Blog

Introducing Custom Entity Dictionaries

Thu 20 August 2015

One of our most popular features is Entity Recognition and Disambiguation, the ability to identify key people, places, organizations, and other things mentioned in your documents. The system works well out of the box, leveraging a number of data sources and advanced machine learning methods to ensure comprehensive Entity coverage across many different languages and styles of writing.

Sometimes your application might need to identify Entities that aren't common enough for TextRazor to know about - niche Product names, Drug names, or specific person names for example. TextRazor's new Custom Entity Dictionaries make it possible to upload large lists of your own entities, which TextRazor will seamlessly identify in your documents and return with the other entities it has found.

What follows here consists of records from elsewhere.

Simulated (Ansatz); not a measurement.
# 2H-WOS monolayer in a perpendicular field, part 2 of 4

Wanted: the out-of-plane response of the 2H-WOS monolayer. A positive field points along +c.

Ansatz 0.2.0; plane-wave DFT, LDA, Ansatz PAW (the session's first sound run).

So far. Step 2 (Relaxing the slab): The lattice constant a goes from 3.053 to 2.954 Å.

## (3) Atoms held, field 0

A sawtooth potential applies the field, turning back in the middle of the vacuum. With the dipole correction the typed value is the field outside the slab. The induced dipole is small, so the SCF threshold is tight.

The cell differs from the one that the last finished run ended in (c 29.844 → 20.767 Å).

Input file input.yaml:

The new feature is fully integrated with the rest of our analysis functionality. Simply create your Dictionary through the REST API or one of our SDKs, and add its ID to your analysis requests. Where the engine matches one of your Entities, it will be returned as part of the usual Entity response. Dictionaries have a number of options that control the matching process, see the documentation for more details.

The system can be used to augment the TextRazor response with a few entities that it misses in your domain, or it can be used to create large dictionaries containing millions of niche entities. Either way, the system takes care of scaling and indexing so there's minimal increase to processing time.

Custom Entity Dictionaries are ready to use immediately. We'd love to hear any feedback you might have on this.